Tuesday, November 6, 2007

177 Megawatt Solar Project in SLO County Announced

PG&E and Ausra just announced a 177 megawatt solar thermal power plant in San Luis Obispo County. It will cover one square mile (640 acres) near the Carrizo Plain. Nifty!

The local paper has a good article here. It will be built on private land. Other coverage here, and elsewhere.

Ausra projects that the power plant will create over 350 skilled jobs on-site during construction, and an additional 100 permanent jobs in the area. The plant will burn no fuel, use minimal water, and have no air or water emissions.
The CPUC application and related documents are here and here.

It sounds like the deciding factor as to the location was the similar to what come up when deciding where to build a data center. You can build one in all sorts of places, but proximity to {major fiber routes, transmission lines} can be a deciding factor because it determines whether the project will have a reasonable cost and ultimately be a success.
John O’Donnell, executive vice president of Ausra, said the site identified for the plant, north of Highway 58, is ideal for the project.

“In developing large solar power plants, the biggest problem is not finding the sun or the land, but finding a place where you can transmit the power,’’ O’Donnell said. “And one of the real shaping things in serving PG&E is looking at the California electric grid and for places where we could put power into the grid. The Carrizo Plain is a major transmission line. That was one of the biggest drivers.’’

and:

Although these agreements dwarf the deal with Ausra, New Energy Finance analyst Nathaniel Bullard said that Ausra is well-positioned.

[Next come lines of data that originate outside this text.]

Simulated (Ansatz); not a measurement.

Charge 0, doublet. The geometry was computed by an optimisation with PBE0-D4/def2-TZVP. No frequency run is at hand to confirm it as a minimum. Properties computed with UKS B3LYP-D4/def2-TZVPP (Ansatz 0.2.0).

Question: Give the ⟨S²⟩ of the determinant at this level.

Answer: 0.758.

Other solar thermal energy projects such as Solel’s Mojave Solar Park, to be constructed in California’s Mojave Desert, will be far away from populated areas and the electric grid. Ausra’s plant, to be located about ten miles north of Carrizo Plain National Monument, may get less sun than the Mojave Desert, but it will be directly under a PG&E transmission line, O’Donnell said.

Ausra’s proposed plant will only need “850 feet to connect,” said Bullard. They’ll be able to “tap right into the electric grid. It’s a lot less expensive and it speeds up the process.”

The high cost of the feeder and trunk lines required to connect to the grid from a long distance are often well outside of a smaller developer’s range.